Re: [stella] Dungeons

Subject: Re: [stella] Dungeons
From: Glenn Saunders <cybpunks@xxxxxxxxxxxx>
Date: Tue, 24 Apr 2001 22:52:27 -0700
At 11:59 PM 4/24/2001 -0500, you wrote:
Heh, in some ways that's cheating too.  You just have to draw the line
even closer.  "But that's not what they intended it to do".  Of course,
think of how many games wouldn't have been made if people had
restricted themselves that way.

If the game is the most important thing, you'll do whatever it takes to make sure the game is realized.


To me, what I find intriguing is the question of what happens when you take the 2600 and grant it all the benefits that come in an era of dirt-cheap memory.

Remember that fighter game that was being written that featured two flickering six-char megasprites? A game like that wouldn't have been written back then because the genre wasn't there and you'd need too much ROM to store the frames of animation. Now you can do it.
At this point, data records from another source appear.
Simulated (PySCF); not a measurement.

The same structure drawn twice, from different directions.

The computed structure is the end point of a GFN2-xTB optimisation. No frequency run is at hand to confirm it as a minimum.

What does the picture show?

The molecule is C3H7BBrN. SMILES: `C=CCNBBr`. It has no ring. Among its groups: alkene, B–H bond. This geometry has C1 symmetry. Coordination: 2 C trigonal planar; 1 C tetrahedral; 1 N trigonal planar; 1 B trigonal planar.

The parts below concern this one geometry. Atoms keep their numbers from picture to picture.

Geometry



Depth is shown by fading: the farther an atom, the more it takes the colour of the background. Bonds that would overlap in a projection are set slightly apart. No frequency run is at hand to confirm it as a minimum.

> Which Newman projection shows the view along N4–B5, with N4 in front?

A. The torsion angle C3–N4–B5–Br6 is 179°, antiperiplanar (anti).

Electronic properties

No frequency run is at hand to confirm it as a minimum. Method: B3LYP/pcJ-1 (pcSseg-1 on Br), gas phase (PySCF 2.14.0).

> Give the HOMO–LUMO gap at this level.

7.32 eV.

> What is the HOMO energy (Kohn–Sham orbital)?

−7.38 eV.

When Doug Neubauer was writing Solaris he felt he needed 16K. 16K was cheap enough at the time, so he used 16K. During the 2600 era there was a steady move from 2K to 4K to 8K to 16K to 16K with Superchip and so on. Up through the end of the machine's lifecycle nobody wrung their hands asking themselves philosophical questions about whether it was right or not to use larger capacity cartridges. Are these latter games to be dismissed, then? Games like Solaris, Radar Lock, Commie Mutants, Robot Tank, Millipede, and others are some of the best 2600 titles that ever came out for the system.

What is so interesting to me about the 2600 is what the additional memory allows the stock TIA hardware to be able to do by unrolling loops and doing other sorts of intentionally "bloaty" things that are otherwise impossible when crunching bytes to fit into a 4K memory footprint.

Tod Frye said himself that the 2600 was mostly limited by the memory, more specifically the RAM. The original hardware designers were only going to put 64 bytes of RAM on the system and later changed it to 128. They also made the mistake of not exposing the read/write and clock wires on the cart port, otherwise I'm certain Atari would have released piggy back expander carts and other elaborate things much earlier because it would have been a much more straightforward process, and certainly as early as a couple years after the 2600 came out memory prices were falling fast enough that the 2600 could have easily been released with 2K of RAM on board at the same cost. Bear in mind that the Astrocade came out in early '78 with 4K RAM on board.

As it stands, the Supercharger is a very elegant beast in how it is able to work at all given the above limitations, and opens up the machine to a lot of extra creativity as is shown by the quality of the Starpath catalog.

The Supercharger is not like an FX chip because it doesn't have a processor on board. It's not like the 32X because it doesn't natively generate video or sounds. So it's not really as much of a "cheat" as you think. It's more akin to the N64 ram pack.

All cart-based systems have ROM on them. Many for the 2600 and others have RAM of one kind or another. Memory is memory. It's still the native CPU and graphics system.

I do agree that 4K is a magic sweet spot for 2600 games where there are just enough tradeoffs to make you aware that there were tradeoffs, but not too many to spoil a well written game. But when you have more memory you can go that much farther with more game depth, more colorful displays, more frames of animation, and so on. That's not necessarily a bad thing either. Even a 64K 2600 game is going to appear minimalistic compared to today's games.

And as for using the machine as the designers intended, even before the 2600 was released Larry Kaplan was repositioning sprites and changing color registers in Air-Sea Battle and Al Miller was creating the first playfield bitmap with Surround, exploiting features that Jay Miner and company never anticipated.

There really are only a small handful of first generation titles that conform to a predictable Stella coding style.